When applying for a home mortgage loan, your lender will perform a front-end ratio calculation to determine the percentage of your gross monthly income that is dedicated toward your housing expenses. Mortgage lenders perform this measurement to ensure that borrowers obtain affordable home loans.
A mortgage underwriter uses an applicant’s gross monthly income in calculating a front-end ratio. You gross monthly income equals your annual earnings divided by 12.
The calculation for a front-end ratio takes into account items that are solely related to your housing expenses, such as your principal and interest payment, property taxes, homeowners insurance, as well as other housing-related costs, such as private mortgage insurance and homeowner association fees.
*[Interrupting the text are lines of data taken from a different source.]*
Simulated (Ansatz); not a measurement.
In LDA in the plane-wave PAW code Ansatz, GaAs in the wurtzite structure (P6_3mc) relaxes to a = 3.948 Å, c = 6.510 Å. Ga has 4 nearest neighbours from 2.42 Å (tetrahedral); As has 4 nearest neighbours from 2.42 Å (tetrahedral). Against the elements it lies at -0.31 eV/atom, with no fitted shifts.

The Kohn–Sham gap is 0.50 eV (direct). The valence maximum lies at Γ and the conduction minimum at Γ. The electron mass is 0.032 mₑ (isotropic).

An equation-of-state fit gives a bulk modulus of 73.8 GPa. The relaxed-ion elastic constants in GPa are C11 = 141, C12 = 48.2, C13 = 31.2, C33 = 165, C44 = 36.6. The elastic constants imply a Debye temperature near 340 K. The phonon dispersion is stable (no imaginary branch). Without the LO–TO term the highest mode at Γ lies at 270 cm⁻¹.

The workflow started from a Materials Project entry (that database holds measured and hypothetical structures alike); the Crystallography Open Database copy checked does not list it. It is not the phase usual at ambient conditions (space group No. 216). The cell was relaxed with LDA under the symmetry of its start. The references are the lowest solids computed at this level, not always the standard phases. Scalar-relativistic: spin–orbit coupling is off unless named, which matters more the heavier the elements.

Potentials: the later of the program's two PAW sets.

A mortgage underwriter will perform a front-end calculation to determine if you qualify for the loan you have requested. He will divide your housing expenses into your gross monthly income to find your front-end ratio. For example, if your total housing expenses equal $1,000 per month and your income equals $4,000 per month, your front-end ratio will amount to 25 percent.
Conventional mortgage lenders often consider a borrower who has a front-end ratio of 28 percent or less to have sufficient income to meet her housing expenses. Loans that are backed with government guarantees such as the Federal Housing Administration and the Department of Veterans Affairs allow a borrower to have a front-end ratio up to 29 percent of her gross monthly income. A ratio higher than this could create an affordability issue and lead to a loan denial. For example, a borrower who anticipates buying a home that carries monthly housing expenses equal to $2,000 per month and earns $4,000 per month will have a front-end ratio of 50 percent, thereby using half of her gross monthly income toward housing expenses.